Mr. McMonigle delivered the car to plaintiff at Sullivan, Missouri, on December 4, 1948. Plaintiff testified that when McMonigle arrived in Sullivan with the car, Mrs. Ruler introduced plaintiff to McMonigle and the latter said: "Here is your car." Plaintiff testified: "I says, `Are the brakes good? Is the engine good? And, is it in a safe condition, as you said?' He says, `Yes, it is your car.' I says, `Come in,' and I gave him a check for $400, the balance of the purchase price."

McMonigle testified that when he arrived at Sullivan on December 4th he was met by Mrs. Ruler. He further testified: "And I got out, and she said, `Well, I will go in and get Mr. Ruler and let him look at it.' And he came out and looked the car all over, got in it, closed the door, and sat there and kind of felt it out, and said: `Well, I believe this will be all right.' And then he got out and closed the door and says, `Come in the office, and I will give you a check.' And that is all of the conversation that took place outside of the building. * * * no warranty of any kind was either given or implied in any instance when I talked with Mr. or Mrs. Ruler. And she was specifically told that no work had been done on the motor, and the only work that was going to be done was on the body and the seat, merely clean up work.

"Q. Was there ever any warranty made by you, or authorized by you to be made, on this car, as far as the brakes were concerned?

* * * * * *

"A. No, sir."

At the time the car was delivered Mr. McMonigle gave plaintiff the certificate of title to the car. The certificate of title was made out to Mr. Ruler.

At the time of the purchase of the car, plaintiff signed an order which contained the following agreement:

"The front and back of this order comprise the entire agreement pertaining to this purchase and no other agreement of any kind, verbal understanding or promise whatsoever will be recognized.

* * * * * *

"This automobile is sold under the standard warranty described below and it is the only warranty, either expressed or implied, made under this order, and carries no guarantee as to the date of manufacture. In the event that this order covers the purchase of a used car, the seller does not guarantee the mileage and the car is sold `as is'."

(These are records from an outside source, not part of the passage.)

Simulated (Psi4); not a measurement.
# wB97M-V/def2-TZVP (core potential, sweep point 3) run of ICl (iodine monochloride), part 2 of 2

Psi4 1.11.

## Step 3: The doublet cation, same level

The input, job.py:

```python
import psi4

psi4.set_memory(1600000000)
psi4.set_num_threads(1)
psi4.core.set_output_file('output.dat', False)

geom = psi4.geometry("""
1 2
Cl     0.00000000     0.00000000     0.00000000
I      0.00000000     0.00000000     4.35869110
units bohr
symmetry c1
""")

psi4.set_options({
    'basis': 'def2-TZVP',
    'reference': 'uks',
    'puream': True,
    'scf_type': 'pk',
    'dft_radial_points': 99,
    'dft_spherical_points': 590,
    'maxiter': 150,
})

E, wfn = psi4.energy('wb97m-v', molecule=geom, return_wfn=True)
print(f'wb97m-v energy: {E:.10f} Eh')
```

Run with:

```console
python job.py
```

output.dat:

About one-half hour after the car was delivered, plaintiff attempted to start the motor but was unable to do so. According to plaintiff's testimony, the battery was dead and was in such condition that it could not be repaired. Neither the foot brake nor the emergency brake would work. At the time the car was delivered there was no horn, speedometer connection, and no gasoline float to indicate the amount of gasoline in the gasoline tank. The ignition key was broken off in the ignition lock, and had to be drilled out. The next day after the car was delivered plaintiff discovered that the left front door was jammed, so that one driving the car could not get out that door. On the second day after the delivery of the car the radiator sprung a leak and had to be soldered. There also developed an oil leak in one of the cylinders. Plaintiff also testified that the transmission was in such condition that it made a grinding noise, and that one of the wheels would lock.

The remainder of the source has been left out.